9. The sampler will:
a. For a vertical coupon, the sampler will squeeze excess moisture from the sampling sponge to
prevent dripping down the sampling surface. The excess moisture is caught in the unlabeled
conical tube from Step 8c and is then discarded.
b. Wipe the surface of the sample using S-strokes to cover the entire sample area of the coupon
(inside the grid) using a consistent amount of pressure.
c. Fold the all-purpose sponge concealing the exposed side and then wipe the same surface
vertically using the same technique.
d. Fold the all-purpose sponge over again and roll up the folded sponge to fit into the conical tube.

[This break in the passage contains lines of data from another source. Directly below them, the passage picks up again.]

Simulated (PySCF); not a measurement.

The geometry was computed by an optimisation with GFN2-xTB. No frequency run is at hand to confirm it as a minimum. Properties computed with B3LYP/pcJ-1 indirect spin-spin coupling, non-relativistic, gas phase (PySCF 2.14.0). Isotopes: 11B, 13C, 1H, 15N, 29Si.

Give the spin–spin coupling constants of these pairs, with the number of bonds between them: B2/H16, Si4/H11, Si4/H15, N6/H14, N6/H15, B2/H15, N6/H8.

e. Carefully place the all-purpose sponge into the 50 ml conical tube that the support person is
holding being careful not to touch the surface of the 50 ml conical tube or plastic sterile
sampling bag.
10. The support person will then immediately close and tighten the cap to the 50 ml conical tube and slide
the tube into the sample collection sampling bag and seal it.
11. The support person will then wipe the sample collection sampling bag with a Dispatch® bleach wipe and
place it into the outer sampling bag.
12. The support person will then seal the outer sample collection bag now containing the capped 50 ml
conical tube (containing the all-purpose sponge) inside a sealed 5.5" x 9" sample collection bag.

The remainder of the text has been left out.